Quote from: Victor Kirhenshtein on August 03, 2017, 10:07:43 AM
Hi,

as I understood it is misconception, not a bug. When you walk object tree end expand object, you see ALL child objects. Interfaces are child objects of a node, so when you expand a node, you see all interfaces. It is irrelevant if you come to that node via subnet, or container, or template, etc. You always will see all objects below.

Best regards,
Victor

So your saying that it is irrelevant that the interface is not configured to have access to that vlan.

expanding the tree via vlan will show the interface since it could be configured to see that vlan, even though its not currently configured for that vlan.

So instead of showing facts, netxms is showing facts and possibilities.

Is there anything in the docs that state that netxms will show the vlan the interface is configured for as well as possible vlans the interface could be configured for?

No other network monitoring system does this that I am aware of.
OpenNMS, PandoraFMS, Zabbix to name a few open source free ones do not do this and neither do ones like Solarwinds or PRTG.

Victor this is very misleading as one expects a network monitoring system to show facts and not possibly configurations.

In any case I am just one user expressing and issue with the on part of the design of netxms which causes confusion compared to other NMS systems and hoping it would recognized as and issue and be fixed by the author.

tomaskir

Quote from: starkiller on August 04, 2017, 05:06:45 AM
In any case I am just one user expressing and issue with the on part of the design of netxms which causes confusion compared to other NMS systems and hoping it would recognized as and issue and be fixed by the author.

I just read through this entire thread.

Actually, you are one user that is fighting the system, instead of trying to understand how it works.

NetXMS make NO assumption, it does NOT show what could be. It shows what is.
You seem to completely misunderstand the concept that one node is one object, and it's linked to (it's bound) to many places around the system.

It's consistency.

The way you are proposing would be way too confusing to existing and new users.
One object, with the same Object ID would show different children (be that interfaces, or VPN connectors, or wireless interfaces, etc.) across different parts of the system.

I REALLY suggest trying to see how the system works and why it works that way instead of arguing why the way that works for thousands of NetXMS users is wrong.

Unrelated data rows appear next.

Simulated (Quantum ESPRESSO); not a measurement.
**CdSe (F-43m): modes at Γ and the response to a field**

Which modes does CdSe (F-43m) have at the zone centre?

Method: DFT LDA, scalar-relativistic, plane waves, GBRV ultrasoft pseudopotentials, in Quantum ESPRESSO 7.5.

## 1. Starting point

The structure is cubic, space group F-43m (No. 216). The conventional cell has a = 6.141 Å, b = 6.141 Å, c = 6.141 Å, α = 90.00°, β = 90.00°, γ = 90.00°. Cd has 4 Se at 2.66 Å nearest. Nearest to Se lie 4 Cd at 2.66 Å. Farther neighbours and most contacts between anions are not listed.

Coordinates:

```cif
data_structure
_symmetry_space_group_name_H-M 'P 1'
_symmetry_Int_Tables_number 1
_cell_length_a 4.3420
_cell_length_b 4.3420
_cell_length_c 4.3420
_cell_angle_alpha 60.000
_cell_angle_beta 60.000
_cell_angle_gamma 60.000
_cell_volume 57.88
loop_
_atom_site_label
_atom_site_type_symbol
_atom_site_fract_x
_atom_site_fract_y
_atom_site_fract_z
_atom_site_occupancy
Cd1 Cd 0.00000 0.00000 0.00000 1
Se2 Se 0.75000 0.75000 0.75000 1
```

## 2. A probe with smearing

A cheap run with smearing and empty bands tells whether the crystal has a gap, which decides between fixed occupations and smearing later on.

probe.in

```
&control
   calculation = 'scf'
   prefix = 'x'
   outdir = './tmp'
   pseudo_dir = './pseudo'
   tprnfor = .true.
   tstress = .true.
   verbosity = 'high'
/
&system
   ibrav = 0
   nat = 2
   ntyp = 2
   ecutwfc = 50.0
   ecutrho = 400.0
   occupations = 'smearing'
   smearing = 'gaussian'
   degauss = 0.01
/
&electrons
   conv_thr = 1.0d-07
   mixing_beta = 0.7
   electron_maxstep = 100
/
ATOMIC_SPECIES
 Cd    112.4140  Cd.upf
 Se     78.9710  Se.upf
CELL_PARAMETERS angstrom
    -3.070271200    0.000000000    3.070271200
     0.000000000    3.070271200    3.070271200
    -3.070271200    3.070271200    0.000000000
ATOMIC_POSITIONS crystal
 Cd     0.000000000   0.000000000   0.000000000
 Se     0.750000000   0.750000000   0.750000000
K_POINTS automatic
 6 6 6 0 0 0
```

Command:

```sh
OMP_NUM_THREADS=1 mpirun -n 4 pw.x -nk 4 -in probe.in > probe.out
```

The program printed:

You make 0 attempts to ask questions, to see why the system behaves how it does, or to understand NetXMS philosophy.
So you will have to accept my post doing the same.

starkiller

Quote from: tomaskir on August 04, 2017, 11:32:21 AM
I just read through this entire thread.

Actually, you are one user that is fighting the system, instead of trying to understand how it works.

Everyone sees it differently.

Quote from: tomaskir on August 04, 2017, 11:32:21 AM
NetXMS make NO assumption, it does NOT show what could be. It shows what is.
You seem to completely misunderstand the concept that one node is one object, and it's linked to (it's bound) to many places around the system.

It's consistency.

I can only restate what the screenshots and config snippet show which is that the screen shots show interfaces as a child of a vlan/subnet that those interfaces are not part of and do not pass traffic for. The 2 objects should not be associated together as they have no association which should warrant such a graphical representation.

Quote from: tomaskir on August 04, 2017, 11:32:21 AM
The way you are proposing would be way too confusing to existing and new users.
One object, with the same Object ID would show different children (be that interfaces, or VPN connectors, or wireless interfaces, etc.) across different parts of the system.

I REALLY suggest trying to see how the system works and why it works that way instead of arguing why the way that works for thousands of NetXMS users is wrong.

I would hope that showing what is there vs showing what isn't there as being there is not confusing for users.

Victor Kirhenshtein

Interfaces are NOT descendants of a subnet - they are descendants of a node. Node can be in multiple subnets.

Best regards,
Victor

starkiller

Quote from: Victor Kirhenshtein on August 11, 2017, 05:05:49 PM
Interfaces are NOT descendants of a subnet - they are descendants of a node. Node can be in multiple subnets.

Best regards,
Victor

I understand a node can be in multiple subnets. When you expand the subnet and it shows the interfaces of that node who are not configured for that subnet in that subnet is what I am referring to.

I have attached another screenshot. The Interfaces with the red circle around them are configured to be in the subnet with the red circle around them. The Interfaces with the Yellow Highlight are configured to be in the subnet with the yellow highlight.

The node is the ge0router, unless I am mistaken about what a node is.

I wanted to make it as clear as possible what I am describing.

Its a bug to me, but a work as designed to you Victor and a few others that use netxms.

I am fine with that as I am not using it in production because of this issue as I do not have time to explain why its visually misrepresented to those who have compared this to other systems out there. Thanks for taking the time to look at it Victor.